Potosí, Bolivia

We arrived in Potosí after a 9.5 hour journey from La Paz with Bolivar. Very comfy journey except there were no toilets (except for a 3.30am stop in the middle of nowhere and a 2 BOB fee) and the bus must have stopped about 6 times whilst leaving La Paz. There’s honestly no such thing as a direct service in Bolivia, whatever you’re told. Our 7am arrival in Potosí (and 15 BOB taxi journey to the main square) was WAY too early. Absolutely nothing was open. I asked a local what time the city starts opening up and she said about 10am or 11am – WHAT?! We tried a couple of hostels but they all told us to come back after 10am.

First impressions were why did we come to this hellhole? First impressions turned out to be correct. Freezing cold and pouring with rain most of the time. Ugh. Funnily enough we ended up in Potosí twice, once on the way to the lively city of Sucre, and once on the way to the Salar de Uyuni or Salt Flats. We stayed at a damp place called Maria Victoria (80 BOB) on our first visit and the far nicer Hostal Carlos V Imperial (160 BOB).

The main square in Potosí, Plaza 10 de Noviembre has a pretty cool mini Statue of Liberty and a nice cathedral too. Cafés we checked out included Cherry’s (they have a fireplace, wifi and cookies so a winner in my book), Café La Plata had a bit of a train station vibe (food isn’t great but there’s a nice enough atmosphere, and the very popular gringo hangout of the Koala Café (also a tour agency). We didn’t eat well in Potosi full stop so couldn’t wait to move on!

There’s a hill towering over the city called Cerro Rico or Rich Hill, a silver mine which kept the Spanish in the jewels they had become accustomed to. There’s a story that says a bridge made of silver could have been built from Potosi to Madrid and the Spanish would still have had silver to bring over it. Intense. There’s still a huge mining culture in Potosí, about 10,000 locals still work there and you can go visit (Koala Tours had a tour for 120 BOB) but we decided against that as the conditions are supposed to be appalling and we didn’t want to contribute to the misery.

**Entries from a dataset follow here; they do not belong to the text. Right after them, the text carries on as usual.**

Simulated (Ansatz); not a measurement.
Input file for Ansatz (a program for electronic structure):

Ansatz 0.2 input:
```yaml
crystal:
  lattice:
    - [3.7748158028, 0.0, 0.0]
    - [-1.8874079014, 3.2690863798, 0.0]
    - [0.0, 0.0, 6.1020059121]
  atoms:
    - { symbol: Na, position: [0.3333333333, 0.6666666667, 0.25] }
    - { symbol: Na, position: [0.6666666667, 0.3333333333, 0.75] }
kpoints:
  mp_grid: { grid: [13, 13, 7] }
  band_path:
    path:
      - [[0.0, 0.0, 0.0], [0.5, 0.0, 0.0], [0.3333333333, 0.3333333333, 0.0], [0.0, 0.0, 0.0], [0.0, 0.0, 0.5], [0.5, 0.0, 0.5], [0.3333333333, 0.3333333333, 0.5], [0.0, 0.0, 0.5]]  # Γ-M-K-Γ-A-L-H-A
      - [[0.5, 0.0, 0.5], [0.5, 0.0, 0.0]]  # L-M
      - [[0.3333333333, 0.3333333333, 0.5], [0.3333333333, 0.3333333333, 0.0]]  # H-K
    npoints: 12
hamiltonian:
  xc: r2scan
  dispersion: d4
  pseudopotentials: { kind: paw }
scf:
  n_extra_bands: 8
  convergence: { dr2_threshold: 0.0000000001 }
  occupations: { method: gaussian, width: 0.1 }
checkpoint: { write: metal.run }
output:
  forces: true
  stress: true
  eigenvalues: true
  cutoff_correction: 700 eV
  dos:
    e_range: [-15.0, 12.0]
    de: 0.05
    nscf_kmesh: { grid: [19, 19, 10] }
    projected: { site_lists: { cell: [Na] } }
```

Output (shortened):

Potosí actually has a great bus station. It’s a huge circular building with all the bus companies upstairs. There are a couple of stalls so you can pick up something for your forward journey. There’s a departure tax at the station (2 BOB) which you can purchase inside or on the bus. They’ll find you!


Potosi’s Cathedral


Tis herself!


Iglesia de Santa Teresa


Isn’t he just lovely


Casa Real de la Moneda


Kinda creepy…


The Dakar Rally was on in the area during our visit


The Cathedral in a Christmas tangle


Cerro Rico

Buses to Sucre: There are plenty of buses throughout the day to Sucre from Potosi’s Neuva Terminal. We went with Alonso de Ibanez for 20 BOB and we had a lovely (and ancient) driver that gave every single car a massive wave. This journey took 3.5 hours.

Buses to Uyuni: You’ll need to go to the Old or Ex Terminal in Potosi to catch a bus to Uyuni (unless you want a 12.30pm bus which goes from the new or neiva terminal) You can get to the Ex Terminal in a taxi for 10BOB (which we did at 6.30am) or on one of the many micros that race around the city for 1.50BOB (A, F, J, P, 6, 8, 50, 70, 130 and 230 all go to the Ex Terminal). Our 7am bus to Uyuni with American took 4 hours from Potosi.